THE MARKET (S&P 500)
IT Trend Model: BUY as of 11/14/2023
LT Trend Model: BUY as of 3/29/2023
SPY Daily Chart: Mega- and large-cap stocks are beginning to underperform based on relative strength to equal-weight RSP. This suggests the rally is broad but also fragile as mega-caps tend to lead the market. Their failed leadership could mean the market would follow them down. The PMO is overbought now as is the RSI. We've been looking for a decline to unwind our indicators but market internals seem to be winning out. Proof of strength is today's rally coming off yesterday's upside exhaustion climax.
The VIX continues to hover in overbought territory on our inverted scale. The upper Bollinger Band is about to meet it. A puncture might mean a downside pivot ahead. Stochastics remain strong. We still see internal strength.
Here is the recording from 11/27:
SPY Weekly Chart: The 2023 high has now been exceeded. Next up is the all-time high. We have a new weekly PMO Crossover BUY Signal so we aren't looking for the return of the bear.
SPY Monthly Chart: To clarify, the monthly PMO turned up as of the last trading day of November. This is bullish for the long term and tells us to expect a breakout above all-time highs. It also assuages any fears that the bear will return in the near term.
New 52-Week Highs/Lows: New Highs popped on today's rally so we no longer have any negative divergences visible. These readers are very high and overbought, but we've seen higher and given the strength of the rally, we could see more than we have in the past. Still we need to be watchful now that they have popped into overbought territory. The 10-DMA of the High-Low Differential had turned down this week, but it has reversed higher. It is also getting overbought.
Climax Analysis: Yesterday we had a marginal upside exhaustion climax with strong volume to back it up. The expectation was for prices to pull back, but that was not to be. Today we have unanimous climax readings on the relevant indicators and strong volume, giving us another upside exhaustion climax. Again we will look for prices to weaken next week.
*A climax is a one-day event when market action generates very high readings in, primarily, breadth and volume indicators. We also include the VIX, watching for it to penetrate outside the Bollinger Band envelope. The vertical dotted lines mark climax days -- red for downside climaxes, and green for upside. Climaxes are at their core exhaustion events; however, at price pivots they may be initiating a change of trend.
Short-Term Market Indicators: The short-term market trend is UP and the condition is OVERBOUGHT.

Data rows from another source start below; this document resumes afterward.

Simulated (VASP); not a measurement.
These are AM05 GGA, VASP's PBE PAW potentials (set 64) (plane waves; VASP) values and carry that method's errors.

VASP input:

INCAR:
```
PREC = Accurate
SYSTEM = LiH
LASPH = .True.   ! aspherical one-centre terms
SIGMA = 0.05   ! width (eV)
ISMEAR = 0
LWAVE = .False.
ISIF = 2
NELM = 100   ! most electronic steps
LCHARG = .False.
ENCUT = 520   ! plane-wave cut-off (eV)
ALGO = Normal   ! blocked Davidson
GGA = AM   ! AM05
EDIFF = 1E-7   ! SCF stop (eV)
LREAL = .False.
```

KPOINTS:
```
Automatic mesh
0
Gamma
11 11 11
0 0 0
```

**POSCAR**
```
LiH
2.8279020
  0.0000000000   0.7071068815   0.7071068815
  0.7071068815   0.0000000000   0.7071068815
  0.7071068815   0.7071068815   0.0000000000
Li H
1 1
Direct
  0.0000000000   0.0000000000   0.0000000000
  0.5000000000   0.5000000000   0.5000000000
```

Swenlin Trading Oscillators (STOs) continued to rise today. Overall they are twitchy and they still sport a negative divergence with price. Both %Stocks > 20EMA and %PMOs Rising are overbought. However, they continue to expand and display strong participation within the index.
Intermediate-Term Market Indicators: The intermediate-term market trend is UP and the condition is EXTREMELY OVERBOUGHT.
The ITBM and ITVM are at overbought extremes. While they could rise higher, they need to unwind soon. The best way to get that is a decline. We have the same number of rising PMOs and Crossover BUY Signals so we aren't likely to see an expansion in %PMO Xover BUY Signals. That indicator didn't drop beneath its signal line, but it is very close.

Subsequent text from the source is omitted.